Closed stephenplusplus closed 6 years ago
From @lukesneeringer on March 20, 2017 16:15
Hello @c0b. Thanks for reporting. This seems feasible. We will look into it soon.
From @c0b on March 21, 2017 1:47
for better management of different jobs, to use a customized jobid is also something needed, from listJobs
I can get the jobId(s) look like these, I can see bqjob_
are from bq command line, bquijob_
are from bigqueryUI, I want all queries from my nodejs app to start with some special naming pattern,
job_ZhgN2K65s_XT1Yq7ooMJhG0TGcQ
job_xAN6iV-dcfb1XnCbpHkOdJ542JY
bquijob_74a81cc0_15aea476e69
bquijob_3c27ca25_15aea468ab4
bquijob_50d0e7e0_15aea45b2dc
job_qGBPt_F45gotmov1sdKobAgTEjk
job_gqUriVZhciWVHrSokbQ2AGIkGXo
job_oRykICSs6Tc7gm4dOQdt3nyQSpc
bqjob_r1f987f469a3e2a33_0000015
bqjob_r56059b08bb57b6ee_0000015
from the REST Reference, both sync and async job can start query with a specified jobReference
with customized jobId
https://cloud.google.com/bigquery/docs/reference/rest/v2/jobs
I have tried put a jobReference
object on the startQuery but it seems ignored?
// jobReference need to be on top level of POST body object for job insert REST API
jobReference: {
projectId: 'my-project',
jobId: 'myjob_' + Date.now().toString(36) + '_' + Math.random().toString(36).substr(2),
},
this feature request could be another issue if you want me to file a separate issue#
From @lukesneeringer on March 21, 2017 19:32
Yes, please file distinct issues for distinct problems. :-)

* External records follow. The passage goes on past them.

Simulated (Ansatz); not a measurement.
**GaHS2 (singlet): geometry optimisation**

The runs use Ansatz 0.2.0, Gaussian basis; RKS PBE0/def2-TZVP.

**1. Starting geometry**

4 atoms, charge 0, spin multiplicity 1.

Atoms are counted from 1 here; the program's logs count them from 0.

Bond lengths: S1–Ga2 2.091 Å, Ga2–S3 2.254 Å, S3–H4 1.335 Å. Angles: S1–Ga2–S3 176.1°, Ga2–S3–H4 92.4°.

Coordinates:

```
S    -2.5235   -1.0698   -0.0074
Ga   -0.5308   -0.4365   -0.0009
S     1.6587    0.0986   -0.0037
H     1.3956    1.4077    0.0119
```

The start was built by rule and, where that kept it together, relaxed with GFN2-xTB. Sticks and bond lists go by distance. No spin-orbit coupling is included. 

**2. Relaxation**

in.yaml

From @lukesneeringer on March 21, 2017 19:46
As best as I can tell, the issue is that the labels are not actual query parameters, but they live one level up.
We take arbitrary query parameters as part of options.params
here:
if (options.params) {
options.useLegacySql = false;
options.parameterMode = is.array(options.params) ? 'positional' : 'named';
if (options.parameterMode === 'named') {
// Redacted; not relevant.
} else {
options.queryParameters = options.params
.map(BigQuery.valueToQueryParameter_);
}
...and then it looks like this in a request:
// Create a job.
self.request({
method: 'POST',
uri: '/queries',
json: options
}, responseHandler);
queryParameters
is not the same as configuration
, which is what I see in the JSON block that the command line tool sent. I am a little afraid to just shift the labels up to be a peer of queryParameters
since I am not sure what the effect will be.
@jmuk Please advise.
From @jmuk on March 21, 2017 22:8
@lukesneeringer -- it seems you're referring query
method, but I think the topic here is about startQuery
; and indeed it only accepts query
property for configuration
as https://github.com/GoogleCloudPlatform/google-cloud-node/blob/master/packages/bigquery/src/index.js#L959
But anyhow, the point is about other properties of the configuration
like labels
will not be specified. I have little ideas how to specify labels
through options
-- it will depend on which of the other properties in the configurations
we want to allow. Does anyone have ideas?
If it's labels
specific, we can special-handle options.labels
.
It's probably better to ask @stephenplusplus and @callmehiphop for the help.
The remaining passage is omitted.